Attorney-General George Brandis described it a “sad day”, Tony Burke said it was a win for “anyone who has experienced racism”, and Conservative Senator Cory Bernardi claimed a conspiracy, arguing Labor and the Coalition might have worked together to draft a poorly drafted law that was doomed to failure.

Senators will have to front up again this morning, with the government determined to pass its cut to the company tax rate before the May budget — and again the government is not guaranteed the numbers it needs. The Guardian reports Nick Xenophon says he will only support the cut for businesses with annual turnover up to $10 million, while One Nation and Derryn Hinch have been convinced to support cuts for businesses with annual turnover up to $50 million. The government’s original plan was for the tax cut to eventually apply to all companies.

DEBBIE NOT DONE WITH US

Tropical Cyclone Debbie isn’t done with the east coast of Australia just yet. After battering towns like Bowen in North Queensland, the storm system, now known as ex-cyclone Debbie, is bringing torrential rain further south in Queensland and even down to northern New South Wales. Residents of Lismore were told in the early hours of this morning to evacuate immediately, with the SES saying the situation is serious as the floodwaters look set to break the town’s levee. In Queensland an emergency alert has been issued for the Logan river, while 90,000 properties remain without power in the south-east of the state. The ABC is live-blogging during the day.

BISHOP V BACKENCHERS

After she was left out in the cold on the China extradition treaty by her parliamentary colleagues, Foreign Minister Julie Bishop has lashed out at backbenchers, telling Fairfax: “If we are going to say these safeguards are worthless, that means we will never have an extradition treaty that doesn’t have the same legal system as our western democracy.” Bishop says Australia would still have the ability to say no to China if, for example, the death penalty were involved in a request for extradition. The Foreign Minister also indicated she would have talks with Labor on the issue. 
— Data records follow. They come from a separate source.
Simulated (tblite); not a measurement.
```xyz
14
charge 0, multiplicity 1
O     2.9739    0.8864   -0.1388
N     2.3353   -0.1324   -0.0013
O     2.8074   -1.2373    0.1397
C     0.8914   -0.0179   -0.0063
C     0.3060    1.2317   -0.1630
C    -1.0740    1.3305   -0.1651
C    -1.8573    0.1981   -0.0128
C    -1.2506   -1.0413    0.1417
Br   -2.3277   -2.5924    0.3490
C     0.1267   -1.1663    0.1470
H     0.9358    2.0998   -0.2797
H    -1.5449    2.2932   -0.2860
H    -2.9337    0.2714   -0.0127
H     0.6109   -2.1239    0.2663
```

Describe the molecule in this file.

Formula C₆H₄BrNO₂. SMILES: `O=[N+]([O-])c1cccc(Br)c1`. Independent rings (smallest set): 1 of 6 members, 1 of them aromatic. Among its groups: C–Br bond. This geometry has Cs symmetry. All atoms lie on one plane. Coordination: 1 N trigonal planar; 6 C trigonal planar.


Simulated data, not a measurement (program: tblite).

WHEN YOU SAY NOTHING AT ALL

“Oh dear…” That’s 3AW’s Neil Mitchell as he realised Employment Minister Michaelia Cash wouldn’t be able to explain how the government had come to the figure that many people on low incomes lived in high-income households, or just how many people that was.

NEW COP, NEW CROOK

New South Wales officially has a new top cop and a new top crook.

Former Labor state minister, famed glutton and lover of suckling pig Ian Macdonald has been convicted of public misconduct. The verdict comes on the back of a corruption finding by NSW’s Independent Commission Against Corruption (ICAC) relating to the granting of a mining licence to former CFMEU boss John Maitland. While a minister, Macdonald ran up thousands of dollars of spending on the public purse, including a $6000 honeymoon with his third wife.

Now on bail, Macdonald will be sentenced in May.

On the other side of the scales of justice, Mick Fuller has been named as the state’s new top cop. Fuller has vowed to curb infighting that has plagued the senior levels of the NSW force in recent years.

WHAT’S ON TODAY

Morwell: It’s the last day for workers at the Hazelwood power station, after the gradual shutdown of the station’s eight boilers earlier this week. The Herald Sun reports union representatives will be on site today, as well as an AC/DC cover band.

Darwin: The Royal Commission into Child Detention and Protection in the Northern Territory will release its interim report today.

Canberra: The Senate will sit again today in order to debate the government’s proposed company tax cuts. Lower house MPs are also required at Parliament House, to ratify any amendments to bills that get passed in the Senate.

Sydney: New president of the Business Council of Australia Grant King will address a lunch held by the Australia-Israel Chamber of Commerce.

READ ALL ABOUT IT

Sydney’s population tops five million, ABS data shows

Islamic State baby killers: Father had contacted Australian government in bid to escape war

THE COMMENTARIAT

One Nation: just who are the Coalition trying to appease here? — Laura Tingle (Australian Financial Review $): “A few figures: 98 per cent of One Nation voters in 2016 were native-born; a third were under the age of 44; One Nation voters identify themselves as “working class” at a rate (66 per cent) strikingly higher than Labor (45 per cent).

Shorten keeps Turnbull on the ropes with help from Abbott — David Crowe (The Australian $) “Labor taps into the frustra­tions of Australians with limited job prospects and finds it is all too easy to paint the Prime Minister as a millionaire who does not care.”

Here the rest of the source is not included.